Tomorrow, I don't know if I can have enough rest or what because I'm planning to work on the urgent task that was given to me two weeks ago. It is due on the first of week of March and the program still encounters error. I have to take a second look on it so by Monday, all I need is to test the program.

Wish me luck with the career I have chosen. I have never thought that I would do coding. It never crossed my mind ever since. Aside from that, I want to feel better already.

Sunday, February 13, 2011

Hello, simple layout

Since I am already a professional now, I have decided to keep the layout of my blog simple but cute. And honestly, I've been so lazy creating creative and colorful layouts so I now present to you the new image of Walkingdoll.

I practically miss blogging. I have been so inactive and just so you know, this blog has been my threshold of thoughts since my freshman year in college. I don't want to abandon this and I still want to write once in a while.

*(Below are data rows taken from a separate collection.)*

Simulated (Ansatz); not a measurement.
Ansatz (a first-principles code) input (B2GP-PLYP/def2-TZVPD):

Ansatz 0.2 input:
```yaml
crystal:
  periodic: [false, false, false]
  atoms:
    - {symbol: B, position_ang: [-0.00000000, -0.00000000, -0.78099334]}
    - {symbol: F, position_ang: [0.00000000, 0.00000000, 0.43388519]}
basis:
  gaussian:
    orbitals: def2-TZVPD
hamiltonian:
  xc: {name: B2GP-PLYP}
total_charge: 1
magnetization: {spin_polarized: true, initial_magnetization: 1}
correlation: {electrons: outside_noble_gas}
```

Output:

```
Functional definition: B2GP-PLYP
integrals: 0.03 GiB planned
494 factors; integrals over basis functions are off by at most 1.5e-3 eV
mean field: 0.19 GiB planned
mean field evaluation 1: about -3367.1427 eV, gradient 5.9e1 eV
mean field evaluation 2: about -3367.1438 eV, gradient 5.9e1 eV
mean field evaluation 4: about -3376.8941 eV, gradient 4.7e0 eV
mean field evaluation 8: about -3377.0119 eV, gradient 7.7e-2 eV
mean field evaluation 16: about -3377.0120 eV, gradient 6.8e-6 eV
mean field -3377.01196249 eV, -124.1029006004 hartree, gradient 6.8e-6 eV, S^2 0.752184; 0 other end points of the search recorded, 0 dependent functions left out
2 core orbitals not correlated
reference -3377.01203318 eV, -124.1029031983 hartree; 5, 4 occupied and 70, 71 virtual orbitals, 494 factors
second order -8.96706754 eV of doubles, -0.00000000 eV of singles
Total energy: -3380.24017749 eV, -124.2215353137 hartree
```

These past few months have been so difficult for me. Well, actually, up to now, but I'm trying my best to divert my attention to other things. But as what I have always said, it has been more than two months and I still feel the same. Nothing has seemed to change. Even if I have already said that I will leave all the painful memories behind and no more dramas this year, still, there are moments that I couldn't help but cry. It is actually driving me insane.

Well, thanks to my friends for always being there. Whenever I need someone to talk to, they are more than willing to listen. I hope I can tell to them everything because I admit, there are some things that I just couldn't share to them, for now.

Of all the advices I have received, the ignore part is the one thing, that I must say, I couldn't do for now. I have been so damn attached and staying away is the least thing I could do. I want to save whatever I can save and besides, it won't change anything if I'll choose to stay away.

All I know is that I just want to be okay. And I know God will help me make it through.